The last time the Texas A&M volleyball team lost a match to Texas State, George H.W. Bush was president, Bryan Adams’ “(Everything I Do) I Do It for You” was the top song on the radio and A&M soccer was two years away from being established.
That was 1991, when the Bobcats took down the Aggies in a five-set thriller in San Marcos. A&M has come out on top in the teams’ 17 meetings since then, a streak the Aggies hope to continue when the Bobcats visit Reed Arena for a matchup Friday at 6:30 p.m.

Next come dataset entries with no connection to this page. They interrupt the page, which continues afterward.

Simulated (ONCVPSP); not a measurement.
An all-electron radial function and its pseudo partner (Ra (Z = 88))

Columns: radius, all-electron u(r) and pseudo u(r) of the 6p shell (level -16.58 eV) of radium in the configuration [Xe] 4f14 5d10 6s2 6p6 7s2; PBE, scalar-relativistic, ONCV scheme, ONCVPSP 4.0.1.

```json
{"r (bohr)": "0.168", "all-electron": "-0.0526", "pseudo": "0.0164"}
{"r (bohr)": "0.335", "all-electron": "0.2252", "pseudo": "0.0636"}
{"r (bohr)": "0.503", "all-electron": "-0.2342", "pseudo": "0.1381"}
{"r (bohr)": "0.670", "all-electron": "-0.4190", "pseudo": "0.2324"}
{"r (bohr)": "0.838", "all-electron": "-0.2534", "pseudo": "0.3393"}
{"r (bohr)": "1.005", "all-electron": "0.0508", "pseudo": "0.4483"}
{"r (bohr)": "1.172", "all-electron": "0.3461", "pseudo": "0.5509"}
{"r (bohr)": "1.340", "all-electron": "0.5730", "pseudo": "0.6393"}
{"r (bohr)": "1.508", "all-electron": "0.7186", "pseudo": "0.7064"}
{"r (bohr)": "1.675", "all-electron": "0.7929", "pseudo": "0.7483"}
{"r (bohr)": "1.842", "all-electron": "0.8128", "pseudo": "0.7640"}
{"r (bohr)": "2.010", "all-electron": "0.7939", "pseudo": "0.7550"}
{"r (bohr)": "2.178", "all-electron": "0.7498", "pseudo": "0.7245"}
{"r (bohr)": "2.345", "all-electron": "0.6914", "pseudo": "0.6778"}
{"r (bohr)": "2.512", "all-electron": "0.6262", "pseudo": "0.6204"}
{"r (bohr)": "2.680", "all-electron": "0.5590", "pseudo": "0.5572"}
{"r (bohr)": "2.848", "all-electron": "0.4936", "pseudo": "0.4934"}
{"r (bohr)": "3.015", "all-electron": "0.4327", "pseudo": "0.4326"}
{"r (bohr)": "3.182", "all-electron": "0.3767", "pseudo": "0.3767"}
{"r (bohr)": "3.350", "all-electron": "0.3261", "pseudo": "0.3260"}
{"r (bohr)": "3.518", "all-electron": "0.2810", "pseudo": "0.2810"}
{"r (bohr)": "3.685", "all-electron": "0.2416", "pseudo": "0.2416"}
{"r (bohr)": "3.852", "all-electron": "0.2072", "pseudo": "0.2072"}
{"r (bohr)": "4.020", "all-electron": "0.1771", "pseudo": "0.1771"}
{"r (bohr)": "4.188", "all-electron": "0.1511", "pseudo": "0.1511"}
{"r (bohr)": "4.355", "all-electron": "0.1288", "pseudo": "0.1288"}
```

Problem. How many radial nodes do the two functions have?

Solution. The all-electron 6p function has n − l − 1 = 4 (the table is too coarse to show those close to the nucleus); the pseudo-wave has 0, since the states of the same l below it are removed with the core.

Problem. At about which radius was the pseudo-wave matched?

The Aggies look to keep the good times rolling and build on a 3-0 start to the young campaign. A&M took down South Alabama and McNeese State in Mobile, Alabama last weekend before a sweep of Texas A&M-Corpus Christi in the team’s home opener on Sept. 2. Reed Arena hosted a crowd just shy of 2,500, a number coach Jamie Morrison hopes to surpass in Friday’s Fish Camp Night.
“I had a moment before the match when I pulled my staff over,” Morrison said. “When you take something over, you have a vision for what it’s going to be, I think, from a volleyball standpoint. When I took this program, a lot of it was geared on what I saw with the 12th Man and being able to build an audience in a place where people care about volleyball and be able to build the sport.”
Texas State isn’t a stranger to the big stage, though. Last season, the Bobcats amassed a 20-10 record with a 12-4 mark in Sun Belt Conference play. They swept No. 13 Houston and took on the likes of Tennessee, California and Kansas. Texas State reached the NCAA Tournament, where it fell to SMU.
The Bobcats opened the season with victories over Houston Christian and Texas Southern before dropping a match on the road against Rice, 3-0. Redshirt sophomore outside hitter Samantha Wunsch and freshman OH MJ McCurdy lead the way on offense with over 30 kills each while fifth-year setter Ryann Torres has tallied 94 assists. Defensively, senior libero Alyssa Ortega has 37 digs.
A&M’s game has been built around sharing the ball, with 14.9 assists per set to rank second in the nation. LSU transfer setter Maddie Waak headlines the effort with 12.2 assists per set, good for fifth in the country. The Katy product earned SEC Setter of the Week honors on Sept. 2 for her efforts during the Aggies’ first weekend of play.
That offense has been guided by an aggressive attack that has seen A&M dominate around the net with 15.9 kills per set, ranking third in the nation. Junior opposite hitter Logan Lednicky, a preseason All-SEC team selection, captains the effort with 4.6 kills per set. Against the Islanders, Lednicky and sophomore middle blocker Morgan Perkins picked up 12 kills each.
“I think it’s crucial to winning matches,” Lednicky said. “You can’t just have one hitter going, going, going because that’s just not going to work out. People will camp out on you and stuff. I think it’s super awesome having as many hitters and the depth that we do. … Just having that spread out is so nice for us, knowing we don’t have that pressure on us to execute every time [and] knowing our teammates have our backs, in that sense.”
The group effort has allowed the Aggies to be one of the most efficient teams in the nation with a hitting percentage of 32.4%. Junior MB Ifenna Cos-Okpalla and Perkins have engineered the attack, hitting at rates of 51.2% and 45.2%, respectively.
A&M’s first three matches of the season haven’t been all-Aggies, though. The team’s opponents have scored 21 points or more in each opening set, with A&M-Corpus Christi putting up 24 points. A&M responded by taking the second set, 25-11.
“I’m happy that they’re able to work through stuff and we’re able to get into those situations, have a conversation within the set and figure it out,” Morrison said. “The beautiful thing about our sport is it starts back over at zero, but the great teams are the ones that can figure it out mid-set. I don’t want to be in the position I told them by the time we get five or six matches in, we need to be ready to go five minutes before the set begins.”
As A&M anticipates a sizable crowd for Friday’s match, Morrison is excited to see the trajectory of the program and the fan support that comes with it.
“I was just really fired up that what I had in [my mind] and the idea for this place is starting to come to fruition,” Morrison said. “I’m proud of that the most.”